Visitors to San Antonio usually have Tex-Mex food on their minds, and for good reason. There is a wealth of variety here and lots of tradition. But the restaurant scene in San Antonio is a lot more sophisticated and cosmopolitan than many people realize. Good French, Italian, and new American food abounds, and there are some one-of-a-kind restaurants that will make any stay here memorable. You can also find some down-home cooking, local taquerías, and neighborhood dives that are genuine to the core and offer an experience that can't be found elsewhere.

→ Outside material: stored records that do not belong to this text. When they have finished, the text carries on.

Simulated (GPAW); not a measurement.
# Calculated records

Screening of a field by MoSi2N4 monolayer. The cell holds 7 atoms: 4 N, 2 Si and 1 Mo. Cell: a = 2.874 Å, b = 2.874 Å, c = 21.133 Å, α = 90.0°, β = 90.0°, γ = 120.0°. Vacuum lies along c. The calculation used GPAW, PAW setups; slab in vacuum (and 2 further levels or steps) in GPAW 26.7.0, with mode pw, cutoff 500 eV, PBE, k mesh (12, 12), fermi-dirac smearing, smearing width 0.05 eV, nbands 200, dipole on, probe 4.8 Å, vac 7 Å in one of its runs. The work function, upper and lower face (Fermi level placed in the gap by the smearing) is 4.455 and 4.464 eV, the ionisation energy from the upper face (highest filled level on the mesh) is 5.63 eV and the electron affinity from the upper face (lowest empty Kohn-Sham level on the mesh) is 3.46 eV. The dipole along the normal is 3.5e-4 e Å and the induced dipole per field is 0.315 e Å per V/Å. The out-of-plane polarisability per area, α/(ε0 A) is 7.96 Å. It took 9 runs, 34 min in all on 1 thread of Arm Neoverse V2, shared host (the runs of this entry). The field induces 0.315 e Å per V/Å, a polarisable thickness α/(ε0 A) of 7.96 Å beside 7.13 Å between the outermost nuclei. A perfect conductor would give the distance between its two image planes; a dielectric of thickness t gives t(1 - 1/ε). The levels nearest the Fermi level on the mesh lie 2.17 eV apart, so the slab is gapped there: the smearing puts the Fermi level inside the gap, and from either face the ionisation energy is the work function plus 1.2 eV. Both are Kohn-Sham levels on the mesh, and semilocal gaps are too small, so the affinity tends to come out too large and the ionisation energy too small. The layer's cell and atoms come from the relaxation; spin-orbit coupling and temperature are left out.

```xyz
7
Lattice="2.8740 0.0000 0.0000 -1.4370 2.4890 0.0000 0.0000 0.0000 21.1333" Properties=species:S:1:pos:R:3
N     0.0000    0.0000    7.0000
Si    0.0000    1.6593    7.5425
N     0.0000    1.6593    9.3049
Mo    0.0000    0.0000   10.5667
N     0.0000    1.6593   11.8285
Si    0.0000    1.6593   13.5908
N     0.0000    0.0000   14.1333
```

The downtown dining scene, especially that found along the River Walk, sees the most visitors; and because most out-of-towners either stay downtown or spend the day there, I devote a good deal of space to restaurants in this area.
Keep in mind, however, that there are many excellent restaurants in other parts of town that can add to your range of dining choices. There are two areas within walking distance of downtown that merit special mention. Both are easily reached by bus, too.
One is the old Pearl Brewery (a 20-min. stroll up the river from downtown). The developers are making this a major gourmet focal point for the city. First, they persuaded the Culinary Institute of America to open a school here, which was recently inaugurated in October 2010. And they've lured San Antonio's most famous chef, Andrew Weissman, from downtown -- he moved his seafood restaurant, Sandbar, here in 2009. In addition to other restaurants, there is a farmers' market and plans to open a microbrewery.
The second hotspot is Southtown, the eclectic, vivacious area just downstream from the city center (a 15-min. walk down the river). It is predominantly Mexican American, with neighborhood eateries and taquerías, and has become a popular place for artists, gallery owners, and innovative restaurateurs. One well-known fixture on the San Antonio scene, the Liberty Bar, which used to occupy the iconic leaning saloon north of downtown, has moved here and set up business in a former convent. You'll have several places to choose from when visiting the sights of King William or shopping the galleries.
There is a wealth of restaurants farther afield, surrounding the prosperous neighborhoods to the north of the city center. Many are on or around Broadway, starting a few blocks south of Hildebrand, extending north to Loop 410. This area caters to the denizens of the wealthy neighborhoods nearby. Here you'll also find several attractions, including Brackenridge Park, the zoo, the botanical gardens, and the Witte and McNay museums. A car is handy when exploring this neighborhood.
Restaurant Categories -- Rather than trying to make fine distinctions between overlapping labels such as Regional American, New Southwestern, and American Fusion, which generally identify the kind of cooking that tweaks classic American dishes using out-of-the-ordinary ingredients -- roast chicken with tamale stuffing, coffee-crusted tenderloin, blue cheese fritters with pesto dipping sauce -- I lump them all into the category of New American. Tex-Mex is, of course, Tex-Mex, and should not be confused with the cooking in the heart of Mexico, which is labeled Mexican.
The price categories into which the restaurants have been divided are only rough approximations, based on the average costs of the appetizers and entrees. By ordering carefully or splurging, you can eat more or less expensively at almost any place you choose.